Snapshots of climate change in the Arctic

Canada’s North is on the front lines of climate change. People are seeing the impacts of climate change in many ways, on the land and in their communities. In a photo contest run by Ecology North, a non-profit environmental group in Yellowknife, NWT, residents submitted images and descriptions of climate change in their community. Ecology North has graciously allowed the CYD to share them with you. (All photos are property of Ecology North).

I live in Deline, NT.  You can see what is wrong with this picture. It is November and our ice still hasn’t frozen on Great Bear Lake.  Last year at this time the ice was completely frozen and we were already on the ice fishing but now we can’t go because it’s not frozen yet. Photo and text by Alfred Sewi.


 

Massive cement block’s line Tuktoyaktuk’s shoreline, keeping the community on the map in the face of higher seas. Photo and text by Jamie Bastedo.

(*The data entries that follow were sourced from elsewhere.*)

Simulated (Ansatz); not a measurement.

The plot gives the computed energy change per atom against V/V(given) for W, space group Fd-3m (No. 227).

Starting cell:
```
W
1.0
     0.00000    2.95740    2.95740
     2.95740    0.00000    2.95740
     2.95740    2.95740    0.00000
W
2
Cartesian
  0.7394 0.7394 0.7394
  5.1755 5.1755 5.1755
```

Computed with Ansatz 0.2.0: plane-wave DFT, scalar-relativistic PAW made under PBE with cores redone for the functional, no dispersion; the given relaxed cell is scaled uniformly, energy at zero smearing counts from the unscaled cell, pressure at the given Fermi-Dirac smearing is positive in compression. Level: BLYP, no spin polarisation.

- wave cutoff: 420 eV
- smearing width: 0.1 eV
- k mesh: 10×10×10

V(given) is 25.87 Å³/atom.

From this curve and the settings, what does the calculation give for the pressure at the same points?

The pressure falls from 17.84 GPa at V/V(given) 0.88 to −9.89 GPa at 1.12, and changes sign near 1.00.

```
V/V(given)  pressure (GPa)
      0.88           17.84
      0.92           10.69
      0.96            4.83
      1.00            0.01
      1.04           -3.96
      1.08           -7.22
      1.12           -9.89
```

The controversial unfinished bridge across the Mackenzie River near Fort Providence gleams in the sun as pieces of ice flow by.  Ground transportation to communities north of the river is inhibited twice a year while waiting for consistently cold weather to construct an ice bridge in winter and sufficient melting for ferry use in the spring. Last winter, the ice bridge was operable from Jan 4 – April 18, 2010.  The new Deh Cho bridge may be an answer to allow for more consistent transportation, especially if seasonal average temperatures rises due to climate change. Photo and text by Kerry Wheler.


Pronounced thermal slumping due to the melting of underlying permafrost – a tangible expression of arctic climate change, Kittigazuit Bay at the mouth of the Mackenzie Delta.  As we paddled by this major thaw-slope, we could literally hear it falling apart. Photo and text by Jamie Bastedo.


Due to the early spring, the shore leads prevented skiers from getting on to the ice. This person waded past the shallow water for one last ski on the ice. Photo and text by Steve Schwarz.